June 5, 2022



The Matterhorn pipeline route stretches across Texas.

The Matterhorn pipeline route stretches across Texas.



Wilco residents speak out against proposed pipeline



Williamson County commissioners heard from concerned Taylor-area landowners on Tuesday about the potential path of a natural gas pipeline. 

The proposed Matterhorn Express Pipeline is estimated to span 490 miles across Texas, from Waha near Odessa to the Katy area outside of Houston. The pipeline would cross Williamson County, entering from the northwest, passing through the Florence, Circleville and Taylor areas, and exiting in the southeast. 

It is a joint venture with Austin-based WhiteWater,  an infrastructure company. 

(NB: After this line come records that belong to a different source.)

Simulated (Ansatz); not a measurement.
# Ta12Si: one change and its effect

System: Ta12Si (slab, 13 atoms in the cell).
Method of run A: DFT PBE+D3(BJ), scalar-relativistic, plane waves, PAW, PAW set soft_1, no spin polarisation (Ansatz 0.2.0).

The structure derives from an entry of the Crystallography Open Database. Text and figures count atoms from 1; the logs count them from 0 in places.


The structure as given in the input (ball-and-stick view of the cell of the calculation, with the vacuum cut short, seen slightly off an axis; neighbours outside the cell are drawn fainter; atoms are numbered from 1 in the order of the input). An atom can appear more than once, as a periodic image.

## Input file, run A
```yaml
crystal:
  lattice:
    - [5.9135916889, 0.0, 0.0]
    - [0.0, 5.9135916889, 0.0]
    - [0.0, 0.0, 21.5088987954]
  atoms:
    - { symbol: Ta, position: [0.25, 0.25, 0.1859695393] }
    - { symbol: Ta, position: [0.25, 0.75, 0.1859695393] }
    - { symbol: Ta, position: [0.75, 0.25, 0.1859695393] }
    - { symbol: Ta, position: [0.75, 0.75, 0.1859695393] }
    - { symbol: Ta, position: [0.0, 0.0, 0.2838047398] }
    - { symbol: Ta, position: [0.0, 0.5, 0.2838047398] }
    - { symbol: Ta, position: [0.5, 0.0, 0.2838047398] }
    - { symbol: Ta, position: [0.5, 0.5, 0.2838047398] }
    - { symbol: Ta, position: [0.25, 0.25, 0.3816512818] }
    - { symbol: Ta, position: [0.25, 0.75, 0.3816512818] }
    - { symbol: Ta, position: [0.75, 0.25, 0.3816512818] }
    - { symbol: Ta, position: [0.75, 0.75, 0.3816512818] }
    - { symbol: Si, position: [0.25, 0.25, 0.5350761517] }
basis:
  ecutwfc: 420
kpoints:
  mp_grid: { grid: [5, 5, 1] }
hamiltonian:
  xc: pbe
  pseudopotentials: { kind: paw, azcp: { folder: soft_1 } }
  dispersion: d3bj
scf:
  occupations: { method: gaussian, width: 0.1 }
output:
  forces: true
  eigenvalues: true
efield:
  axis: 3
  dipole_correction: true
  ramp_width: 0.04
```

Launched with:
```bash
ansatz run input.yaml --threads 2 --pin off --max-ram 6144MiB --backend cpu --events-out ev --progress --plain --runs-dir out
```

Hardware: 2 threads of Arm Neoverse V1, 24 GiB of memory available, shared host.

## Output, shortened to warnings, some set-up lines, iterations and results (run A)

The Taylor-area property owners said they were contacted a few months ago by representatives from Matterhorn to agree to conduct a land survey on their properties. Surveys lead to the company making an offer to use the land as an easement once the pipeline path is decided. 

Three Williamson County residents spoke out against this process in commissioner’s court Tuesday. 

“The State of Texas has given private, for profit pipeline companies the governmental power of eminent domain, apparently without restriction,” said Carol Fox, who owns a property in Taylor along the San Gabriel River. “How Texan is it simply to barge in and ruthlessly run over people? A pipeline company such as Matterhorn should be willing to listen to and work with the people.”

She said the proposed route would have the pipeline cut directly through the middle of the land owned by her and her brother. She spoke about family gatherings that have taken place on the property, and how the pipeline would put them to an end. 

“Are you willing to build a bonfire near a natural gas pipeline?” she asked. 

She called on commissioners to express “solidarity” with county constituents by passing a resolution to oppose the path of the pipeline, in the hope of redirecting its path around their and other residents’ land. 

“If a company can waste money by choosing the very most expensive place to build its pipeline, surely it can accommodate landowners to minimize the damage to their properties,” she said. 

Betty Zimmerhanzel, former owner of Circleville Store and Grain Inc., also implored commissioners to weigh in on the pipeline. 

“With your help, we got Samsung to come to our area,” she said. “I was told that route at one point was being considered until [Matterhorn] found out Samsung was being built there. 

“There are other routes they could take that would not affect this county. All we’re asking is to consider this.”

The court did not respond to the speakers or the request for a resolution against the project, but Commissioner Russ Boles, who represents Precinct 4, said he will be reaching out to speak to the citizens privately. 

Many of the families whose land is being considered for the pipeline project have hired legal counsel and intend to fight the survey, which would then likely lead to easement agreements with Matterhorn.